Wes Anderson and Roman Coppola, Moonrise Kingdom
Mark Boal, Zero Dark Thirty
John Gatins Flight
Michael Haneke, Amour
Quentin Tarantino, Django Unchained
Best Adapted Screenplay
Tougher to pick than the original screenplay category, I reckon the academy will play sensible and go for the best-written (and least appealingly titled) of these, Silver Linings Playbook. Actually no, d’you know what, I’ll say Argo.
Lucy Alibar and Benh Zeitlin, Beasts of the Southern Wild
Tony Kushner, Lincoln
David Magee, Life of Pi
David O. Russell, Silver Linings Playbook
Chris Terrio, Argo
Best Foreign Film
I don’t know enough about these films to make a pick myself, but I reckon Amour is nailed on to win this one.
Amour - Austria
Kon-Tiki - Norway
No - Chile
A Royal Affair - Denmark
War Witch - Canada
Searching for Sugarman is the likely winner here.
5 Broken Cameras
How to Survive a Plague
The Invisible War
Searching for Sugar Man
Best Documentary Short
Again, no real idea which should win – I’ll stab in the dark and say Open Heart – a nice, Oscar-friendly title.
Mondays at Racine
I’d love to see The Pirates! win it; I reckon it’ll actually be between Brave and Wreck-it Ralph, of which I’ll plump for the latter.
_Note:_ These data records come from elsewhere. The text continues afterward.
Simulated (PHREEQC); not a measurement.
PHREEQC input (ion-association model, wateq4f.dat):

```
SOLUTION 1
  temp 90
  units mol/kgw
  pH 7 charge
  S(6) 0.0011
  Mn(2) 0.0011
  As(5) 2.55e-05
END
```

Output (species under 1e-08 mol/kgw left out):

Brave: Mark Andrews, Brenda Chapman
Frankenweenie: Tim Burton
ParaNorman: Sam Fell, Chris Butler
The Pirates! Band of Misfits / In an Adventure with Scientists, Peter Lord
Wreck it Ralph, Rich Moore
Deakins should win: as we all know, he’s now winless from ten nominations including this. However, I think Claudio Miranda will win for the gorgeous Life of Pi
Anna Karenina, Seamus McGarvey
Django Unchained, Robert Richardson
Life of Pi, Claudio Miranda
Lincoln, Janusz Kaminski
Skyfall, Roger Deakins
Zero Dark Thirty was quite sparsely and intelligently edited, sustaining what could’ve been a long slog of a movie into something feeling relatively compact, despite the radical change in pace toward the end. Will the Academy agree? Probably not – they’ll give it to whoever they give Best Picture to – in this case Lincoln or, more likely, Argo.
Jay Cassidy and Crispin Struthers, Silver Linings Playbook
William Goldenberg, Argo
Michael Kahn, Lincoln
Tim Squyres, Life of Pi
Dylan Tichenor, William Goldenberg, Zero Dark Thirty
Best Sound Editing
I’d say Life of Pi to win on this one. It’s a hard category to judge, as so much is dependent on the screening conditions in which you saw the movie, but I’d be happy enough with Pi winning.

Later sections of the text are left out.